Sunday, 24 May 2015


   Sunday May 17th and it was a morning's ride to Peterborough.  We were not held up by the beaver ambush....
 ...but by the disappearing trail.....
 ...and once in Peterborough Lady had to accede to the attentions of her many fans...
 and negotiate a maze of streets and parks and yet another grill bridge (we could not follow the trail across a lock gate)
..but eventually we found ourselves on the trail out of town meandering through Jackson Park.
 I managed to find a barn near the trail (thank you Lydia and Russell) though the insects were troublesome both inside and out and I ended up huddled down in my sleeping bag under the stars again.
 Monday 18th and incidentally Victoria Day in Canada, which rather oddly celebrates Queen Victoria's birthday - I suppose it is any excuse for a knees up with the Canadians.

Crossing local landmark Doube's trestle bridge near Orange Corners...
It is 200 metres long (apparently reduced from 500 metres by filling in) and is suspended 29 metres above the Buttermilk valley, offering panoramic views to those without a fear of heights - I tramped across with head down and eyes firmly on the planks.
It was another hot and muggy day, so it was great to find this idyllic lunch spot at Reaboro with covered picnic area out of the sun and even a portaloo!  

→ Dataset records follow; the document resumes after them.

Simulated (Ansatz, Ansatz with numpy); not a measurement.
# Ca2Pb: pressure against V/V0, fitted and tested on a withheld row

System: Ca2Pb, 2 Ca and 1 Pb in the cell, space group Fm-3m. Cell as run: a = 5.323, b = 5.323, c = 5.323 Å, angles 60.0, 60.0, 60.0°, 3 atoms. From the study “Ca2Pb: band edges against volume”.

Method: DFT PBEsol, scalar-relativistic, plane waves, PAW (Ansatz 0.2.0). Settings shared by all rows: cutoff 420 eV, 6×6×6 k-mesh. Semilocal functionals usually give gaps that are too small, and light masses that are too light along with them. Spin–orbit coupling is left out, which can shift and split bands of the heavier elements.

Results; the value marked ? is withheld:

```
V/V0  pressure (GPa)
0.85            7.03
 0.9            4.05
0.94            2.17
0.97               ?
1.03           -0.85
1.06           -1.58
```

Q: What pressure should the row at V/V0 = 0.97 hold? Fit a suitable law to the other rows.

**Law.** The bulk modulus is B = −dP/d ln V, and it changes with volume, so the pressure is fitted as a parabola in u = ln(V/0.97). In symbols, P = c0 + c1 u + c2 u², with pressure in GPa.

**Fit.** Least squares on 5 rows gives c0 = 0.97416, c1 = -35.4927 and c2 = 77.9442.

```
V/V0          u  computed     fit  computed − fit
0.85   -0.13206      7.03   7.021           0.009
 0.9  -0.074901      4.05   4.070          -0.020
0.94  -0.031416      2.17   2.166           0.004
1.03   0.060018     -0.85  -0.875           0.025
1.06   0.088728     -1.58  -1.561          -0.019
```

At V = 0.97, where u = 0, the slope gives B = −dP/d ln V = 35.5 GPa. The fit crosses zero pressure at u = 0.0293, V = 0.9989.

Spring blossom on the trail...
An interesting challenge to negotiate these gates in Lindsay with saddle bags..
After a long hot and sweaty day I was relieved to find somewhere to stay at last when I noticed a neat barn with a horse head weathercock and well kept paddocks.   Shane Warner used to breed and compete barrel racing quarter horses but sadly had to sell them due to a stroke. The spotlessly clean barn was now used for storage, but wife Gladys cleared a space for a lounger to put my sleeping bag on.  I eagerly accepted the offer of a shower, cup of tea and sandwich, and enjoyed a good horsey chinwag with Shane. 
Lady had use of a large grassy paddock, but the mosquitoes came out in force that evening, and I was thankful Gladys had said I could bring her into the narrow central alleyway in the barn. When I opened the door I was hit by a tremendous buzz of insects and this lasted until well up to midnight.  By then there was also a bit of a breeze and the mosquitoes abated enough for me to turn Lady out again.